The upward pressure on the Consumer Price Index (CPI) came primarily from two sources: higher food and shelter costs.
Food prices, the largest factor, increased 7.4% during the 12-month period to February, on the heels of a 7.3% increase in January. Shelter costs, the second largest, increased 3.0%, slightly slower than the 3.3% rise in January.
These gains offset lower transportation costs, which continued to exert strong downward pressure on consumer prices in February. Transportation costs were down as a result of lower prices for gasoline and for purchasing and leasing passenger vehicles.
Gasoline prices in February 2009 were 19.7% below levels in February last year. Excluding gasoline, the CPI rose 2.5% in the 12 months to February. Overall, energy prices fell 8.8% during the 12-month period to February, less than the 10.9% fall in January.
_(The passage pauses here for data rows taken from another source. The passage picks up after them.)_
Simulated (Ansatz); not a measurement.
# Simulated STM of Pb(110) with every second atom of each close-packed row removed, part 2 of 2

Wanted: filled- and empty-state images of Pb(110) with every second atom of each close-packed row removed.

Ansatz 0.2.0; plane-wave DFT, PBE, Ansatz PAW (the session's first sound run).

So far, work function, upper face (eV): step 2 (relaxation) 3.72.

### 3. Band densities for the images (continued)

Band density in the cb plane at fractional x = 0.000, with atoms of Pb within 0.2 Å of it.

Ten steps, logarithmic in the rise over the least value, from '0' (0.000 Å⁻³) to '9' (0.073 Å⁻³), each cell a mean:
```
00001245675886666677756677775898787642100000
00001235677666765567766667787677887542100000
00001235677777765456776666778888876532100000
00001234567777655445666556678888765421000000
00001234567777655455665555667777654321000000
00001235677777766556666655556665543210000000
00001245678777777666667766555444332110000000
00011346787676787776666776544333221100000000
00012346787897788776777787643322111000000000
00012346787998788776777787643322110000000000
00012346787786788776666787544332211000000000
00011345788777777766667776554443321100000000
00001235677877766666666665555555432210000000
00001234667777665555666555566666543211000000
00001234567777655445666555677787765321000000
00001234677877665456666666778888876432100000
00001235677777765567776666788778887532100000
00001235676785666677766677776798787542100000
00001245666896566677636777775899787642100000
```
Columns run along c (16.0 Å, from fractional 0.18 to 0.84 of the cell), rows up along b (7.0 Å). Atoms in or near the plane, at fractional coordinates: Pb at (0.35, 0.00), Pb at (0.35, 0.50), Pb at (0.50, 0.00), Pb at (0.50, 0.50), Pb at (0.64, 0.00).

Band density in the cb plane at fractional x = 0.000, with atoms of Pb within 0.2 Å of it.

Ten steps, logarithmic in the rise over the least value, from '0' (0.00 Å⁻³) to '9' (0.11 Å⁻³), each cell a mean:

Of the eight major components in the CPI, six recorded increases in the 12 months to February: food; shelter; household operations, furnishings and equipment; health and personal care; recreation, education and reading; and alcoholic beverages and tobacco products.
Out of these major components, upward pressure on the CPI came largely from an increase in prices for food. Excluding food, the CPI rose 0.2% in the 12 months to February. Rising shelter costs were the second largest upward contributor to the increase in the CPI.
Sustained declines in transportation costs (-5.8%) partly offset rising prices for food and shelter items. Continuing price declines for clothing and footwear items also helped to temper consumer price increases in the 12 months to February.
The cost of food continued to be pushed up primarily by prices for food purchased from stores, which rose 8.9%. The main contributors were a 25.8% hike in the price of fresh vegetables, a 9.7% rise in the prices of bakery and cereal products, and a 6.1% increase in meat prices.
February’s increase in costs for shelter was due primarily to higher mortgage interest costs and prices for household utilities. Mortgage interest costs, which are a function of housing prices and interest rates, and which take account of the fact that most homeowners do not change houses or re-contract their mortgages very frequently, were up 5.0% in the 12 months to February. This increase was largely the result of higher housing prices.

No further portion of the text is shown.